Transfer Pricing Obligation in Nicaragua

Transfer prices refer to the amounts set between related parties for the transfer of tangible and intangible goods or services. The guiding principle behind these is the “Principle of Free Competition“, which means that prices agreed upon between related parties cannot differ from those agreed upon by independent companies in similar operations and circumstances.

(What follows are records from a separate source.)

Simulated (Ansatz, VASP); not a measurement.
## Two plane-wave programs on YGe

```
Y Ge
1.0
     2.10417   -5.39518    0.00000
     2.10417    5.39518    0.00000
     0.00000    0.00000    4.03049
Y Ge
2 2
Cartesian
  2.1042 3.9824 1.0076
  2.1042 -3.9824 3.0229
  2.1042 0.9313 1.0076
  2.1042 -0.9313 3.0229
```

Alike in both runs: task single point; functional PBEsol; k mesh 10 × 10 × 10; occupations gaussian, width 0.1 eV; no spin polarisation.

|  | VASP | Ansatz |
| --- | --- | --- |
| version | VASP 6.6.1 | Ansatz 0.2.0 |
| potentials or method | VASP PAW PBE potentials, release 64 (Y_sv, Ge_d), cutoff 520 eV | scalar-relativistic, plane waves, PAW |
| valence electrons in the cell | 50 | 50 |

Nicaraguan legislation regulates transfer pricing in the Tax Concertation Law, applying to operations conducted between related parties, both resident and non-resident, including companies operating under the special regime of free trade zones. There are several criteria by which it is determined whether companies are related, such as:

    1. Common shareholding.
    2. Voting rights.
    3. Decision-making capacity over companies.
    4. Kinship relations.
    5. Business association.

It is important to note that current tax legislation establishes the obligation for taxpayers to have sufficient information, documents, and analysis to assess their transactions with related parties at the time of filing their annual income tax return. In this regard, the General Directorate of Revenues (DGI) may request taxpayers to provide their updated transfer pricing studies and all supporting documents related to transactions with related companies at any time. Failure to comply with this requirement may result in penalties and tax adjustments for the taxpayer. Therefore, it is important to review the availability of this information and documentation, as well as the validity of transfer pricing studies.